Tuesday, July 25, 2006

Rainbow Romances

Sarah’s already written a little about gay romance, and I can’t mention the topic without adding a reference to Scott and Scott’s description of their heroes, but what I want to focus on are the ways in which homophobia, as well as acceptance of homosexuality, can be expressed via the secondary characters in romance.

The controversy that was triggered last year about homosexuality in romance is still alive. It began, or at least garnered a special report at All About Romance, when
we learned that RWA sent out a questionnaire to its 9,000 members presenting them with possible new definitions of Romance. I have not seen the questionnaire, but have been told by those angered by it that it was part of a calculated plan to close off RWA membership to writers of Romantica and Gay/Lesbian-themed Romances.
Whether or not that is true, in fact, is almost besides the point. Because by now many of RWA's members believe it to be the case, and quite a few authors have resigned their memberships in protest.
Now Kate Rothwell has commented on
a letter published in the Romance Writer’s Report written by Jan Butler, in which Ms Butler argues that the Romance Writers of America’s definition of romance should be changed to exclude homosexual romances. She brings in morality, slippery slopes and paedophilia to justify her argument. This prompted a characteristically strong rebuttal from the Smart Bitches. As many on both these threads have pointed out, paedophilia is completely different from homosexuality, but the technique being employed here to smear homosexuals is one which is used worldwide. For example:
The “Australian Family Association” (AFA) represents itself as a guardian of the “traditional family” of mother, father and natural children. In its campaign against the Western Australian law reforms [‘affecting the status of homosexual men and lesbians to ensure equality in the eyes of the law’], it used newspaper adverts, leaflet drops and billboard posters inter alia, to represent its position and to try to influence public opinion and to persuade the government not to proceed with these changes. These public representations consistently focused on the "age of consent" issue and portrayed homosexual men as sexual predators against young boys - rapacious paedophiles.

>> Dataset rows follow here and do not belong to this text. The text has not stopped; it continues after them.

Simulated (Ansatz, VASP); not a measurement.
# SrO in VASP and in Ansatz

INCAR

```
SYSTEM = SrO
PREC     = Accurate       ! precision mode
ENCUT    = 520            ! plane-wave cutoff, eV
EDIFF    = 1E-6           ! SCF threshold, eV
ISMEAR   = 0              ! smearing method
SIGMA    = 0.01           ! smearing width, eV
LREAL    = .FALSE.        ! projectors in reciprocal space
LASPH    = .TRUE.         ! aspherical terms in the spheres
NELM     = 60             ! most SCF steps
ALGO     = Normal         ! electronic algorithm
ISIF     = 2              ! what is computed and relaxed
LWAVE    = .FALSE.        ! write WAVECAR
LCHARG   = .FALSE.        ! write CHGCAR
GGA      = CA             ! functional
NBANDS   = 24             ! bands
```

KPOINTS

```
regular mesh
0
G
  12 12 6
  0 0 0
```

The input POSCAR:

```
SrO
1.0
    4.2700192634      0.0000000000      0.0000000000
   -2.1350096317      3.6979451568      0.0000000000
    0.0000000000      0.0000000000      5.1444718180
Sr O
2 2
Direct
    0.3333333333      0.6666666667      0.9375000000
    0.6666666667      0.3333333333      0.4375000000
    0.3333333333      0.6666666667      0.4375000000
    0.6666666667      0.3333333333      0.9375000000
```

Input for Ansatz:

In contemporary Australia conscious vilification of the “other” has been increasingly apparent as a significant tool in stirring group fears and mobilising paranoid-schizoid anxieties. (Shafer, 2002)
This technique is one which is identified as homophobic by PACE, a UK charity ‘promoting lesbian and gay health and wellbeing’:
Homophobic attitudes may consciously or unconsciously be expressed through:
  • stereotyping
  • pathologising (not normal/deviant - mad, bad or sick)
  • hostile/aggressive (verbal & physical abuse)
  • ridiculing (e.g. jokes, offensive slang)
  • pitying (e.g. "what a shame")
  • ignorance/confusion/embarrassment voyeuristic (e.g. prurient interest in what lesbians do in bed)
  • sexist (e.g. "not a real man/woman", "all she needs is a good ****"
  • marginalising/seeing as "other"
  • rejecting
  • indifferent to suffering caused
  • confusion of homosexuality with paedophilia, leading belief that lesbians and gay men should not be around children
  • discriminatory - aware or unaware, formal/institutionalised or informal
  • over-compensating (e.g. insincerely "nice", "some of my best friends ...")
It seems to me that homophobic attitudes in the romance writing and reading community are expressed within romance novels as well as in the opposition to gay and lesbian romances.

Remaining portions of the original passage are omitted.